National Sugar Cookie Day, folks!
I hope you’re celebrating along with me, because these are one of life’s little simple culinary pleasures. I’m not much for “secret” ingredients usually, but this recipe kind of has some; believe me, if you skip them, you’ll miss them! That teeny pinch of cinnamon and squirt of lemon juice are not obvious when you eat a cookie, but add that little extra *what* that give these soft and chewy sugar cookies a bit more dimension. Let’s get baking!
1 c. (2 sticks) unsalted butter, room temp.
1 1/2 c.sugar
1/2 tsp. baking powder
1 tsp.baking soda
1 heaping tsp. kosher salt
1 small pinch of cinnamon
1 1/2 tsp vanilla extract
1/2 tsp. lemon juice
1 large egg
2 3/4 c. all-purpose flour
Preheat the oven to 350F.
Combine the butter, sugar, baking soda and powder, salt and cinnamon in the bowl of an electric mixer fitted with a paddle attachment. Start on low speed to combine, then kick it up to medium and cream until light and fluffy, 5 minutes.
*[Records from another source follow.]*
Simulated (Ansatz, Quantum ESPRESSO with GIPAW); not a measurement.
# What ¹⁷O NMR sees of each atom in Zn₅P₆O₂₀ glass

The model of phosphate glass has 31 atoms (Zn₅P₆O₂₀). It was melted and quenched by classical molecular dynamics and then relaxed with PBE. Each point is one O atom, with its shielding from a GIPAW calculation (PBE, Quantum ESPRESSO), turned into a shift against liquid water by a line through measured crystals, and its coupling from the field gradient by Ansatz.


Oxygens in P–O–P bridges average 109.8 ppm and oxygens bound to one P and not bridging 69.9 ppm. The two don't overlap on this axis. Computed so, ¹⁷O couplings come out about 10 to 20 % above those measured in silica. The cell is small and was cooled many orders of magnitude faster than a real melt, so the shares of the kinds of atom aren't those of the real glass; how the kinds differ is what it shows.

Scrape the bowl down with a rubber spatula. Add the egg and continue to cream the mixture on medium an additional 5 minutes, then scrape the bowl down again. Add the flour a 1/2 c. at a time on low speed and mix just until everything is well combined.
Roll the dough into Tbsp.-sized balls, and place on a paper-lined sheet pan. Bake until crispy on the outer edge but still pretty soft in the center, and light golden brown.
Let them cool just enough so they don’t burn your tongue, then eat with reckless abandon.